CUDA 7: NSight Warning: "Stepper Failed: Trying to step invalid warp"


I am trying to port my application to CUDA 7 (from 6.5), but unfortunately the resulting behaviour changes and is not comprehensible to me. At first some info about my toolbox and rig:

  • GTX750ti (Maxwell GM107)
  • NSight with MSVC 2012
  • CUDA 7
  • x64 (does not change if i386 is chosen)
  • sm50

The concrete phenomenon I observe is the following: In debug mode, the program runs fine, in release mode the kernel does not terminate (i.e. it stays in an endless loop). After some analysis I stripped it down to the following sass lines:

        /*1188*/              @!P0 LDS.U.32 R0, [R6];
        /*1190*/              @!P0 IADD32I R0, R0, 0x1;
        /*1198*/              @!P0 STS [R6], R0;
        /*11a8*/                   LDS.U.32 R2, [R6];
        /*11b0*/                   ISETP.GT.U32.AND P1, PT, R2, 0x65, PT;
        /*11b8*/               @P1 EXIT;
        /*11c8*/                   ISETP.GT.U32.AND P1, PT, R14, 0x2, PT;
        /*11d0*/               @P1 BRA (.L_79);
        /*11d8*/                   SYNC 
        /*11e8*/         {         MOV32I R2, 32@lo(_ZN4CUDA20NumericalIntegration16_QuadraturModuleE);
        /*11f0*/                   LDS.U.32 R0, [R6];        }
        /*11f8*/                   MOV32I R3, 32@hi(_ZN4CUDA20NumericalIntegration16_QuadraturModuleE);

What you can see is a compiled loop. Okay so what happens: I start with a single 32 thread warp, all threads are active. R0 is loaded with a value from shared memory (which is 0 at the beginning). This value is incremented by the first thread and afterward checked against 0x65 by all threads, which is the end of loop condition. The second ISETP is used to determine if the threadId is higher 2 - in this case the threads should be set to inactive (branch to loop start).
P1 is true for the first 3 threads (0, 1, 2) but after executing line 9. I get the following warning from NSight: “Stepper Failed: Trying to step invalid warp”. After that, threads 0…2 are set to inactive and do not resume anymore. The result is an endless loop (as counter is not incremented anymore).
When using a GTX650 (sm30) the code works as expected. I already tried updating the driver to the current one, but this did not make any difference.

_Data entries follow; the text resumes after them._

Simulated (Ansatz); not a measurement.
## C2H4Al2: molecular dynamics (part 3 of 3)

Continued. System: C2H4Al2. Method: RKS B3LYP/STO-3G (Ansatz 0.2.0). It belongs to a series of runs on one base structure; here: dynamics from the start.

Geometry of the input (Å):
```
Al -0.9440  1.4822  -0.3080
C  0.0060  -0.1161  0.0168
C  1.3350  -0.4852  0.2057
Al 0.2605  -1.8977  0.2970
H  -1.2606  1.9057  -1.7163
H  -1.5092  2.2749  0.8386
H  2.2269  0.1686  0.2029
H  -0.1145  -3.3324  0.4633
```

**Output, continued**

Any help kindly appreciated

The code appears to be calling syncthreads in a location containing thread divergence which is not allowed in the current programming model. Can you post the CUDA C source code.

Please find the corresponding code below.

#define LEADING_THREAD      (threadIdx.x == 0)
#define BI_WARP_ID           threadIdx.y

__shared__ volatile unsigned int jobID[INTEGRALS_PER_BLOCK];

        jobID[BI_WARP_ID] += 1;              

    if(jobID[BI_WARP_ID] >= 101)
    if(threadIdx.x < 3) 
        _QuadraturModule.WriteIntegralValues(jobID[BI_WARP_ID], 1);

This is it pretty much - please note this is a totally stripped debug version without any reasonable functionality, just to isolate the error. In the called function WriteIntegralValues() values (i.e. 1) are written to global memory. If you need any further info please let me know.

Thanks for your help!